What is Real Estate Title?
Title refers to the concept of legal ownership of a piece of real property. The physical document form of title for a piece or real estate is a deed.
There are many different types of deeds and you should consult with an attorney to determine the proper type of deed that suits you best for your particular transaction.
A common misconception prior to and at closing is that Closing Protection Coverage protects your title for the property. Closing Protection Coverage is protection for you in case the closing agent steals the closing funds or fails to follow closing instructions provided by the parties. Ohio law mandates that Closing Protection Coverage be offered to all parties (seller, buyer, lender) at closing.
Three common examples of Title Assurance
An examination that will provide what the public records show in regard to title. This report is used by an attorney to indicate whether title is marketable. This is not any type of title insurance, just an opinion of title to determine the marketability of title. An Attorney Opinion is only a possible instrument to correct a title defect for 4 years from the date of opinion as the only protection a buyer could have would come as a negligence claim against the attorney.
Certificate of Title
Another form of Attorney Opinion that reflects the marketability of title and the liens and encumbrances attaching to the land. This is not any type of title insurance, just an opinion of title to determine the marketability of title. A Certificate of Title is only a possible instrument to correct a title defect for 4 years from the date of opinion as the only protection a buyer could have would come as a negligence claim against the attorney.
The broadest form of Title Assurance is Title Insurance. Title Insurance policies are contracts between you and an insurance company. Under the terms of the policy, the company ensures that you hold marketable title to the real estate described in the policy. Title Insurance policies cover you against defects of title; however, there are exceptions to coverage that will be contained in the policy, and you and your attorney should carefully review the list of exceptions. A maximum amount of coverage (typically the purchase price) will be listed in the policy if a defect arises that is covered by the policy. The cost of Title insurance is typically higher than an Attorney Opinion or Certificate of Title as Title Insurance covers non-records items, such as fraud, forgery, false impersonation, execution by a minor or insane or incompetent, non-recorded deed(s), undisclosed marriages and/or divorces, but an Attorney Opinion or Certificate of Title do not.
Owner's vs. Lender's Policy
There are two types of title insurance - a lender's policy and an owner's policy. When you obtain a loan, the lender will require that you purchase a lender's title policy to protect their investment in the property. Owner's title insurance is optional, but it protects the homeowner by paying claims and legal fees should a problem arise.

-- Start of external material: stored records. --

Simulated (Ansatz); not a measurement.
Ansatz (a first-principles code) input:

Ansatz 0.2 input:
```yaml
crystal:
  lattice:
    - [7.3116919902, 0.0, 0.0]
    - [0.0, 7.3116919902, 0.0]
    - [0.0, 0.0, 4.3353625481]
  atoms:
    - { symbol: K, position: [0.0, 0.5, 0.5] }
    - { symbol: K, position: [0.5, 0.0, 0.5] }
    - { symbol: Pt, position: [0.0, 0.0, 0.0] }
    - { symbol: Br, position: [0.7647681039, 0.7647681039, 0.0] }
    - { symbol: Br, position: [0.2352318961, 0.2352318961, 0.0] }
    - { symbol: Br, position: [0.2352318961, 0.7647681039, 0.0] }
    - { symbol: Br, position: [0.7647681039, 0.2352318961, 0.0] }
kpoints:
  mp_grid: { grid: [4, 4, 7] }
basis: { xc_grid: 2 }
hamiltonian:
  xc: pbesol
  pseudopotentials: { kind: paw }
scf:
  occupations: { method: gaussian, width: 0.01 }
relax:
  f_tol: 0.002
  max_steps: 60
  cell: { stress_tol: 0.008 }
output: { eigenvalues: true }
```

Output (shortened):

A Lender's Title Policy does not protect the owner, only the lender. A Lender's Policy protects the lender's interest in the property should a problem arise. It does not cover the owner's equity in the property and will not pay the homeowner's legal expenses if there is a problem. Only an Owner's Title Insurance policy will protect the homeowner.
What is the Cost of Title Insurance?
The cost of title insurance is a filed rate with the State of Ohio Department of Insurance and should be consistent by all providers. However the title exam and closing services may vary based on the company you work with. Click Here for a Title Insurance Calculator via First American Title.
How long does Title Insurance last?
Owner's Title insurance is a one-time insurance issuance and will not require additional renewals and does not expire or lapse. An Owner's Title Insurance policy will be in effect as long as the buyer or the buyer's heirs own the property. (A one-time premium for the entire length of ownership)
A Lender's Title Insurance will be in place as long as the mortgage holder maintains a mortgage and promissory note for the property.